If you're a programmer this has happened to you. You've built or known a
project that starts out with a well-defined purpose and a straightforward
mapping from purpose to structure in a few sub-systems.
But it can't stand still; changes continue to roll in.
Some of the changes touch multiple sub-systems.
Each change is coherent in the mind of its maker. But once it's made, it
diffuses into the system as a whole.
Soon the once-elegant design has turned into a patchwork-quilt of changes.
Requirements shift, parts get repurposed. Connections proliferate.

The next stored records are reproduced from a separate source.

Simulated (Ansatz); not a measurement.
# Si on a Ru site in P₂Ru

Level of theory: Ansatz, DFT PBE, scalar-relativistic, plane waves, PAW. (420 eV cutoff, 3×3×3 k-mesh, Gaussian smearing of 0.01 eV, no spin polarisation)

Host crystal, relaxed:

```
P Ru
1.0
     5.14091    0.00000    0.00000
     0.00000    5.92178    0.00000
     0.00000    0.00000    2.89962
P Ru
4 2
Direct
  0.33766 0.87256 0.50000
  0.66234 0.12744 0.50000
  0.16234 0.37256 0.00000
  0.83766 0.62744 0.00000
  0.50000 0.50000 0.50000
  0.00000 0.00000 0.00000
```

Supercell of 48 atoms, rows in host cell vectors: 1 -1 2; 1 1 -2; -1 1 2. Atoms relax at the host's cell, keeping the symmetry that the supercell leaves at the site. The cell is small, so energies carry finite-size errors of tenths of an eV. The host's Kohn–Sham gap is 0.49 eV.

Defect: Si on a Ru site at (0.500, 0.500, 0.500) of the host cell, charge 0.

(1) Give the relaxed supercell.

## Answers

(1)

Veterans who watched this evolution can keep it mostly straight in their
heads. But newcomers see only the patchwork quilt. They can't tell where one
feature begins and another ends.
What if features could stay separate as they're added, so that newcomers could
see a cleaned-up history of the
process?
Solution
Start with a simple program.
// Includes // End Includes // Types // End Types // Globals // End Globals int main(int argc, char* argv[]) { if (argc > 1) { // Commandline Options } return 0; // End Main }
It doesn't do much, it's just a skeleton, but it's a legal program and it builds and runs. Now features can insert code at well-defined points in this program:
:(after "Includes")
#include <list>
#include <string>
The first line above is a directive to find an existing line matching the pattern "Includes", and insert the following lines after it. You can insert arbitrary fragments at arbitrary points, even inside functions:
:(after "Commandline Options")
if (arg == "test")) {
run_tests();
return 0;
}
A simple tool will splice them into the right places:
int main(int argc, char* argv[]) { if (argc > 1) { // Commandline Options if (arg == "test")) { run_tests(); return 0; } } return 0; // End Main }
With the help of directives, we can now organize a program as a series of self-contained layers, each containing all the code for a specific feature, regardless of where it needs to go. A feature might be anything from a test harness to a garbage collector. Directives are almost too powerful, but used tastefully they can help decompose programs into self-contained layers.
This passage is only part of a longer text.